The Trump strategy to steal the election, thus far, seems as well thought out as Trump’s plans to replace the ACA with something even better. More a favorite talking point than an actual plan.
As I noted on September 28, a successful effort to steal the election would rely on Republican operatives, with Trump simply giving signals: ‘The linchpin: “if his Republican allies play the parts he assigns them.” ‘
Most Republicans aren’t playing along at this stage, in stark contrast to the successful effort to “Stop the count” in Florida in 2000. As Rachel Maddow observed in a 2009 look back at the Brooks Brothers riot to intimidate officials to stop counting ballots in Miami-Dade, the ruckus was well planned. New York State Chairman of the Republican Party, Brendan Quinn, and New York Republican Congressman John Sweeney organized the the effort.
As Maddow explained, “The mob that the GOP sent to stop that count in Miami was billed at the time as a spontaneous, grassroots uprising …,” but it consisted of national Republican operatives — none from Miami — at least a half dozen who were paid for their services. Maddow identifies several of them by name and position — 1 though 10 — in the photo above.
“Many of these Brooks Brothers rioters went on to pretty good jobs in the Bush-Cheney administration,” Maddow reports. “That mob scene they participated in became something that Republicans put on their resumes.”
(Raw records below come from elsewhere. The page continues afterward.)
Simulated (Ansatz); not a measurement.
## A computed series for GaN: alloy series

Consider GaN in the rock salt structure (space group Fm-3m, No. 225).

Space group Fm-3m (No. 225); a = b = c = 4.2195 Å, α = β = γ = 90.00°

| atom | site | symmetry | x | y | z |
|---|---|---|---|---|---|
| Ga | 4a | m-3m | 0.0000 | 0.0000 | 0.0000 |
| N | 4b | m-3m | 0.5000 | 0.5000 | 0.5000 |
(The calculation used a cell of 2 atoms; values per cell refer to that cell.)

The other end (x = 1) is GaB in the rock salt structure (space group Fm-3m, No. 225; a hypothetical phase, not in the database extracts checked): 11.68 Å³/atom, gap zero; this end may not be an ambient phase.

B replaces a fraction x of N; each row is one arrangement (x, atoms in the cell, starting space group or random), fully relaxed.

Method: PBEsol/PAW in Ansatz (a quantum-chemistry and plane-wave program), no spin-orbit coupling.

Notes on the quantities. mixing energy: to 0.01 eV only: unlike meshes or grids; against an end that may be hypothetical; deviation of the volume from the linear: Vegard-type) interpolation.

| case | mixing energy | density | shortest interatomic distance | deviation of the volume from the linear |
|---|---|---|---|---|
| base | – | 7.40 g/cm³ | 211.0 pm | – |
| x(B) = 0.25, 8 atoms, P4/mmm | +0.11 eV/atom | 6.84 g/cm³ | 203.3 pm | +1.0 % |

The Brooks Brothers riot occurred in early December, a month after the election. So there’s plenty of time for mischief in 2020 — and well into January 2021 for that matter. But thus far, it appears that Trump is flailing away without much effective, organized support. And — as I wrote on Wednesday — many Washington Republicans (even those, I suggest, who — as reported today — believe that Trump’s campaign carried them to reelection this week) almost certainly welcome a Biden White House after four years of Trump. There are distinct advantages to escaping from Trump’s craziness, while gaining an unalloyed partisan enemy (whom I’m sure McConnell believes will likely serve a single term) at the other end of Pennsylvania Avenue.